Voltage Mode PWM Operation
Under normal load conditions, the IC operates in voltage
mode and generates a fixed frequency pulse width
modulated signal to the drivers. Duty cycle is controlled over
a wide range to maintain output voltage under line and load
variation. Voltage feedforward is also included to take
account of variations in supply voltage VIN.
In the half-bridge topology requiring isolation between output
and input, the reference voltage and error amplifier must be
supplied externally, usually on the secondary side. The error
information is thus passed to the power controller through an
opto-coupling device. This information is inverted, hence 0 V
represents the maximum duty cycle, while 2 V represents
minimum duty cycle. The error information enters the IC via
pin EP, and is passed to the PWM generator via an inverting
amplifier. The relationship between Duty cycle and VEP is
shown in the Typical Characteristic Graph, Duty Cycle vs.
VEP 25 °C , page 12. Voltage feedforward is implemented by
taking the attenuated VIN signal at VINDET and directly
modulating the duty cycle.
At start-up, i.e., once VCC is greater than VUVLO, switching is
initiated under soft-start control which increases primary
switch on-times linearly from DMIN to DMAX over the soft-start
period. Start-up from a VINDET power down is also initiated
under soft-start control.
Half Bridge and Synchronous Rectification Timing
Sequence
The PWM signal generated within the Si9122E controls the
low and high-side bridge drivers on alternative cycles. A
period of inactivity always results after initiation of the soft-
start cycle until the soft-start voltage reaches approximately
1.2 V and PWM controlled switching begins. The first bridge
driver to switch is always the low-side (DL), as this allows
charging of the high-side boost capacitor.
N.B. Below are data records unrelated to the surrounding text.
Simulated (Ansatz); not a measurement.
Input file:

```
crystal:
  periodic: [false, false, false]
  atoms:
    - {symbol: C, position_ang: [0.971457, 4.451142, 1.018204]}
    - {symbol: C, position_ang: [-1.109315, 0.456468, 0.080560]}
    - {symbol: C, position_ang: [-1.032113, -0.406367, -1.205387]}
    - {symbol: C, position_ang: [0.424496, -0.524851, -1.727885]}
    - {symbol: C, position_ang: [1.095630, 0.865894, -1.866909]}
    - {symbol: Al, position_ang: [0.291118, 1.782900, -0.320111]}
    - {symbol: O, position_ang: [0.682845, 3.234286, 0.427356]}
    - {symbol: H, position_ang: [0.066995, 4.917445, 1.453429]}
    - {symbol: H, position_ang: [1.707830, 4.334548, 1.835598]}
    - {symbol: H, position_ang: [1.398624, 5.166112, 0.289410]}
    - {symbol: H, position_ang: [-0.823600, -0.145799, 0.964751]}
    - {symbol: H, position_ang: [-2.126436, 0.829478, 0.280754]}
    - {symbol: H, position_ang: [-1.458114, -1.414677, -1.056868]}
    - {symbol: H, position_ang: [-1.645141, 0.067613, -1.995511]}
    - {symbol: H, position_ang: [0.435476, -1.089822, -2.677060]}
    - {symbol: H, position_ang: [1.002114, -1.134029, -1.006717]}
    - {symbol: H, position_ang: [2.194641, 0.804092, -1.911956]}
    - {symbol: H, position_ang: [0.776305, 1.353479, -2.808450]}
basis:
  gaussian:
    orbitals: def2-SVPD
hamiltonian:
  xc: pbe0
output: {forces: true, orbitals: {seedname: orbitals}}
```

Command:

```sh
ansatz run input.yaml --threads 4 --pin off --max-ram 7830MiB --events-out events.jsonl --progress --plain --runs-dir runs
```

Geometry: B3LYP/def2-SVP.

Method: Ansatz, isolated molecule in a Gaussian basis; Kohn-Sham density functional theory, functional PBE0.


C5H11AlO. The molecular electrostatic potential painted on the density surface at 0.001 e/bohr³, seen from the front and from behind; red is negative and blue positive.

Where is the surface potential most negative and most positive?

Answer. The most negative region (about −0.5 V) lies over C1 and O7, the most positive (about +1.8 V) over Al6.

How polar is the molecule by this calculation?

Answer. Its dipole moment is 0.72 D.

The timing and coordination of the drives to the primary and
secondary stages is very important and shown in figure 3. It
is essential to avoid the situation where both of the
secondary MOSFETs are on when either the high or the low-
side switch are active. In this situation the transformer would
effectively be presented with a short across the output. To
Document Number: 73866
S-80112-Rev. D, 21-Jan-08
Si9122E
Vishay Siliconix
avoid this, a dedicated break-before-make circuit is included
which will generate non-overlapping waveforms for the
primary and the secondary drive signals. This is achieved by
a programmable timer which delays the on switching of the
primary driver relative to the off switching of the related
secondary and subsequently delays the on switching of the
secondary relative to the off switching of the related primary.
Typical variations of BBM times with respect to RBBM and
other operating parameters are shown on page 14 and 15.
Primary High- and Low-Side MOSFET Drivers
The drive voltage for the low-side MOSFET switch is
provided directly from VCC. The high-side MOSFET however
requires the gate voltage to be enhanced above VIN. This is
achieved by bootstrapping the VCC voltage onto the LX
voltage (the high-side MOSFET source). In order to provide
the bootstrapping an external diode and capacitor are
required as shown on the application schematic. The
capacitor will charge up after the low-side driver has turned
on. The switch gatedrive signals DH and DL are shown in
figure 3.
Secondary MOSFET Drivers
The secondary side MOSFETs are driven from the Si9122E
via a center tapped pulse transformer and inverter drivers.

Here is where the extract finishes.